It is a subtle distinction, perhaps, but I am old-fashioned enough to believe that good journalism should expose and explore subtle distinctions. ‘What might design be?’ is a question. Describing and sharing what design is has value in encouraging people to discover new wrinkles of this fascinating pursuit, but it is not a question: it is the provision of an answer. I boldly suggest that questions are far more interesting than answers.
It seems to me that if we approach this particular question with an open mind then the situation is very different to that closed, rather self-congratulatory impression you get from many design journals. This impression is painfully apparent to the uninitiated, who in my experience are more likely to be respectfully intimidated than skeptical and disdainful, as perhaps they should be.
Reading much of the design press, you can also get the impression that the producers have forgotten that ‘cool’ and ‘good’ are not the same thing. ‘Cool’ and ‘good’ are not the same thing. If the overwhelming impression an intelligent non-designer gains from a magazine is 'hey, isn't this cool, and aren't we cool, you and I, for knowing it', then something is amiss. The moment's best furniture, clothes, objects, bars and restaurants - most design-related organs are more of a latter day 'gentleman's outfitters' updated so that the bloodless, androgynous urban dandy, he or she, has all they need for an aesthetically better life. A better German bike courier's messenger bag, better Spanish shoes, better Japanese stationery: artfully generic and label-free, or crafted from industrial discards and finished with fine details? Take your pick.
This might offer all the high-calorie comfort and entertainment of shopping, but those non-mail-order catalogues (can you tell me the trade price on the B&B Italia sofa on page 85?) rarely stoop to posing uncomfortable questions, or airing awkward truths. The first among these must surely be the relationship between wealth and design. It's not good, it's not bad, and it's not discussed.
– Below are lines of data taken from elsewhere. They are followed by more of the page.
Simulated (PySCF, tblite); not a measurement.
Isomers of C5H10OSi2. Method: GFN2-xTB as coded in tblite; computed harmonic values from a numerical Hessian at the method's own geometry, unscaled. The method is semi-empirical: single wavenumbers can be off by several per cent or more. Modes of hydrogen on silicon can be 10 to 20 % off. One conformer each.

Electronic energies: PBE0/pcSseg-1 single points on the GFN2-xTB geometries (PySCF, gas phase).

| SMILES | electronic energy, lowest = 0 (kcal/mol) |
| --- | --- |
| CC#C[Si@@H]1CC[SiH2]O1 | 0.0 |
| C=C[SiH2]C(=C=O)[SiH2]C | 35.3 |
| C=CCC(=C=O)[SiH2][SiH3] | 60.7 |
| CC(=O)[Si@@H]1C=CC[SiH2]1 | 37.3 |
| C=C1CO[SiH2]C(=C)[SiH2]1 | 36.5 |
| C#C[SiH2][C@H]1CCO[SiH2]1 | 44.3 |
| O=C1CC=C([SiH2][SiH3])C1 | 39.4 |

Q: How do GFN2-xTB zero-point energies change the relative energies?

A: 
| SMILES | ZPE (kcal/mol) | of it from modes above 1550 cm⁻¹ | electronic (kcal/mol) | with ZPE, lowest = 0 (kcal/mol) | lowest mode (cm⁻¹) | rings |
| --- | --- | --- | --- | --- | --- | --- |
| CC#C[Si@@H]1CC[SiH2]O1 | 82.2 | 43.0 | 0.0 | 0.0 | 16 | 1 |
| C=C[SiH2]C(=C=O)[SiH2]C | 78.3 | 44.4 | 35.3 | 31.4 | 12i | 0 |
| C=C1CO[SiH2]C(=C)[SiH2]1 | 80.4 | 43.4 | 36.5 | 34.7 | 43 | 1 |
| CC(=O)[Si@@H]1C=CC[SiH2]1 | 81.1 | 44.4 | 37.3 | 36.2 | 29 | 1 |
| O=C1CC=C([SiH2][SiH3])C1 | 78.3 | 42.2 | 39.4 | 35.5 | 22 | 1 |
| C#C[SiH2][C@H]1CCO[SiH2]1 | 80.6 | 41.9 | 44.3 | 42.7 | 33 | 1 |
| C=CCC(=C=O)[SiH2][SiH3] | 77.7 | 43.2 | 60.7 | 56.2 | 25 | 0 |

The 'Andy' sofa, 370 cm long, 3-seat with a chaise lounge upholstered in a mid-range fabric, costs $AUD27,325.00. That is $US25,374 by today's exchange rate. What does it mean to spend more than $25,000 on a sofa? Is there any way that can be a reasonable thing to do? The Federal minimum wage decision for 2009 in Australia is an income of $AUD543.78 per week. So the sofa is worth just over 50 weeks of the minimum wage, virtually a year of person hours. You may think I am mounting some socialist argument about the distribution of wealth by pointing this out; I confess to such a bias, but that is not really my point. My point is one of perspective and relativity, and the conditions that provide insight to the designer. By pushing design into such stratospheric heights, we disconnect our focus as designers from the experience of the vast majority of people in our society. Is that ok?
Certainly, in order to do so, we must avoid uncomfortable questions about wealth and privilege, and the bearing these things might have on aesthetics. However, I am less interested in the moral implications of that than in the fact that we are excising from the ‘world’ of design much of those things which quite simply make up the world. Worse crime still: it’s boring. Boring to avoid straying from the ‘best of the best’, to censor what constitutes ‘serious’ design.
Forget about the morality of it for a moment, this isn’t just about morals or even ethics. What are you buying when you spend so much? An argument can be made that quality takes time and costs money, and that a brilliantly crafted designer piece will last far longer, and perform better, than the cheaper alternative. That is almost certainly true, and I also wouldn’t like to see the working designer unable to reap the rewards of their creativity, knowledge and training.
But again, it is a question or relativity. Let’s be honest here, there has to be a point where this argument fails to hold water, and become mere cover for privileged indulgence. Where does the line fall? Three times the cost of a functional alternative? Ten? Twenty? Someone tell me: is a bona fide B&B Italia sofa worth 50 weeks of the minimum wage? Am I the only one who thinks this is all a bit distorted?
I have in my apartment a very awkward object. It certainly does not constitute, and would not ever be considered, ‘serious’ design. I suggest that it hasn’t been designed at all, at least not in the conventional sense. It is a timber easel, hand-carved, standing six feet high. What I like about this easel, on loan from a friend who couldn't bear its lack of Scandinavian minimalism, is that it would never appear in a design journal. Never. It doesn't even manage kitsch, although it might manage to figure in a social realist photograph, perhaps one taken in Kentucky or Miami.
This makes it a fascinating object to me, and while I won’t defend its aesthetic qualities (should I have to?) I will say that I like having it around. The reasons for this have a lot to do with what it evokes for me, and the pleasure I get from the design-canon-violating aesthetics of hand-carved timber. The thing even has flowers carved into it, and part of it appears to be shaped like a pair of spectacles, or breasts. (The easel pictured here is not the actual one, but you get the idea.)
Does this damage my credentials as a ‘serious’ designer? Probably. What a relief that is.